Wilkie Collins, in his ‘"Woman in White,"’ makes the following observations upon this subject. They are curious, and, we believe, true, upon the whole:

‘ "At any time, and under any circumstances of human interest, is it not strange to see how little real hold the objects of the natural world amidst which we live can gain on our hearts and minds? We go to Nature for comfort in trouble and sympathy in joy, only in books. Admiration of those beauties of the inanimate world, which modern poetry so largely and so eloquently describes, is not, even in the best of us, one of the original instincts of our nature. As children, we, none of us, possess it. No uninstructed man or woman possesses it. Those whose lives are most exclusively passed amidst the ever changing wonders of sea and land are also those most universally insensible to every aspect of Nature not directly associated with the human interest of their calling. Our capacity of appreciating the beauties of the earth we live on is, in truth, one of the civilized accomplishments which we all learn as an art; and more: that capacity is rarely practised by any of us except when our minds are most indolent and unoccupied. How much share have the attractions of Nature ever had in the pleasurable or painful interests and emotions of ourselves or our friends? What space do they ever occupy in the thousand little narratives of personal experience which pass every day by word of mouth from one of us to the other? All that our minds can compass, all that our hearts can learn, can be accomplished with equal certainty and equal profit to ourselves in the poorest as in the richest prospect that the face of the earth can show."

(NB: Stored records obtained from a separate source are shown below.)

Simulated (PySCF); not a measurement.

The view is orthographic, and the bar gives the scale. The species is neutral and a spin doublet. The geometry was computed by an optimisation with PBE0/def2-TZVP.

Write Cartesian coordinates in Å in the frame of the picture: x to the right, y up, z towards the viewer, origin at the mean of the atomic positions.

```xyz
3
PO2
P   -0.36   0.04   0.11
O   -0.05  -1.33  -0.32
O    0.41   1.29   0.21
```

’ These ideas will appear strange to many, but we are disposed to think there is a great deal of truth in them. Lord Macaulay has proved in his history that the magnificent views in the Scottish highlands, which now command the attention of every traveller, were not at all estimated a century ago. He quotes from the books of a number of travellers of that period to prove the fact. It was not until Scott began to throw around them the halo of his genius, that they began to be admired and appreciated. We doubt very much whether English travellers would admire the beauties of the Rhine, the Alps, and Italy, half as much as they do, had Childe Harold never been written. A taste for art is a cultivated taste, beyond all doubt. No man admires the masterpieces of the great painters at first sight, as he does after long study. Their beauties grow upon the student, and he finds a new one every day. Campbell, the poet, who is said to have possessed a fine taste for the arts, spent several hours every morning while at Rome before the Apollo Belvidere; and he declared it would take him a lifetime to arrive at a proper perception of all its beauties.

If then a proper appreciation of the beauties of art is an acquirement, why may not a proper appreciation of the beauties of Nature be an acquirement likewise? The faculty which enables us to perceive the one is the same faculty that enables us to perceive the other. Let any man look for the first time upon any natural object which he has heard much spoken of; the sea for instance, or the Falls of Niagara. He is almost sure to be disappointed. It is only by studying them for a long time that they unfold themselves in their true beauty and majesty.